Angus and Sadie
Reviewed by Avery Largent (age 9) for Reader Views (7/08)
“Angus and Sadie” by Cynthia Voigt was a good book about two dogs who are very different, but being raised together on the same farm. Angus is black and handsome, easy to train, and sure of himself. Sadie is reddish, hard to train, and very unsure of herself. This book plunges into the details of Angus and Sadie’s life together and how things can work out. The characters are very easy to relate to, and the adventures they have are realistic, and I found myself getting very attached to these dogs.
The biggest struggle that Angus and Sadie go through with each other is who is “better” and more heroic. When they are in the midst of this fighting, the dogs seem to think the same way humans would if they were in this struggle. Angus always expects himself to always be better and more heroic than Sadie. Sadie thinks she is not as good as Angus, but she believes she could be almost as heroic. When Angus is the hero, Sadie has no problem with that. Not a tad of jealousy or anger, she just goes with the flow and she expects Angus to be smarter and better than her. However, when Sadie is the hero of the moment, Angus is jealous, surprised, and angry. He ignores her. I believe this constant struggle is a lot like conflict you would find with any a human sister and brother.
Angus and Sadie’s struggles are always interesting and written in a realistic style. Author Cynthia Voight sticks to the traits and behaviors of Border Collies. Their adventures include herding sheep and protecting the farm animals from predators. Their adventures are told in a quick-paced, exciting style. Their interesting adventures keep you engrossed and turning the pages.

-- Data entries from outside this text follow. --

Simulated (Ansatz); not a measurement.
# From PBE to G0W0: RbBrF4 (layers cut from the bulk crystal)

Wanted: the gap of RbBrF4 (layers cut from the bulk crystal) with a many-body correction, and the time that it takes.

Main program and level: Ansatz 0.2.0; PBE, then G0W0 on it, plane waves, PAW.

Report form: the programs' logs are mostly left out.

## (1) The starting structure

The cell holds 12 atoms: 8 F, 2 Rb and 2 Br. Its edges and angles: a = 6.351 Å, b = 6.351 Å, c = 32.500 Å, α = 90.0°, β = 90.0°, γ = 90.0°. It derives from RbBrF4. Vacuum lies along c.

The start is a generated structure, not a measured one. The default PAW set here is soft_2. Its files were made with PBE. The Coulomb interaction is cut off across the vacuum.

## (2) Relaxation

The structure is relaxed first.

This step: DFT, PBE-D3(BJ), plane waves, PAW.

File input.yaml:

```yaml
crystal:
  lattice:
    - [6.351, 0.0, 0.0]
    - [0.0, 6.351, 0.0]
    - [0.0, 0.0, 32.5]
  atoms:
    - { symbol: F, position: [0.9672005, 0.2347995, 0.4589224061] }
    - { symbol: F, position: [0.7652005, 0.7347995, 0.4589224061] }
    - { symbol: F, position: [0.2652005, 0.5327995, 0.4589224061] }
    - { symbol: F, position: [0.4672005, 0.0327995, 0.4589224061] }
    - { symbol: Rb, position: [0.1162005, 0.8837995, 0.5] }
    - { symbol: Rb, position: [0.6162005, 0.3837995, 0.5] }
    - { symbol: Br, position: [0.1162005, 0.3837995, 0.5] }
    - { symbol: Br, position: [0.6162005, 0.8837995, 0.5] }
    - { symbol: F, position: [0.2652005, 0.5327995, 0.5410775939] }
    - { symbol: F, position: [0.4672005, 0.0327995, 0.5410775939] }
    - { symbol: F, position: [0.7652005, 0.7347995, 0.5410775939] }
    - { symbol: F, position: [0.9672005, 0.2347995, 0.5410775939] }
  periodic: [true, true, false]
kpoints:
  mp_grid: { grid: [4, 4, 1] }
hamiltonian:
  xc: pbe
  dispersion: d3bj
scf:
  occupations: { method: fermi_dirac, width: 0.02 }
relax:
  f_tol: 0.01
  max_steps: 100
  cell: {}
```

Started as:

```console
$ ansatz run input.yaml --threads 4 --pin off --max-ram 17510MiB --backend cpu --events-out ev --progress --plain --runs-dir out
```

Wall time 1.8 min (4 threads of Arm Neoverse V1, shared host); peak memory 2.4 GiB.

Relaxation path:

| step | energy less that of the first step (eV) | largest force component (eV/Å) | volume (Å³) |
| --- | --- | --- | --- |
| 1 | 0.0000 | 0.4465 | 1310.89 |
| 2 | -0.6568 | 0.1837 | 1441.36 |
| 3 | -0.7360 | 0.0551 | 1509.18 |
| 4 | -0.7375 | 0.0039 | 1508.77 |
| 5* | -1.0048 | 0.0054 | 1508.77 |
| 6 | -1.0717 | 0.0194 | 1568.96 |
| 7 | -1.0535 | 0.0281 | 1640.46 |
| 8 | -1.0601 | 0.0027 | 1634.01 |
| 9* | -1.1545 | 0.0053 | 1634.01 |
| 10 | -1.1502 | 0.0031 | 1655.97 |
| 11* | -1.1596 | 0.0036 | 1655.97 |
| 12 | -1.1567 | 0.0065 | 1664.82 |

This book does, certainly, get you attached to these characters. Scattered throughout the book, there are little things like your dog might do — funny things, gross things and surprising things. At the same time, it shows just how smart dogs are and are not just little brainless, hairy, strange creatures compared to us. The things Angus and Sadie say and think are so human like, you begin to feel as these dogs are friends of yours. I admit, a little while after I read it, while I playing with my dog, I accidentally said “Angus” instead of his correct name.
This book is a great tale for kids any age. With such relatable characters and human-like struggles, this book keeps you turning the pages. I would recommend “Angus and Sadie” by Cynthia Voigt to my friends with a grin. I hope to reread this book again sometime soon, and hope that everyone who reads it enjoys it just as much as I did.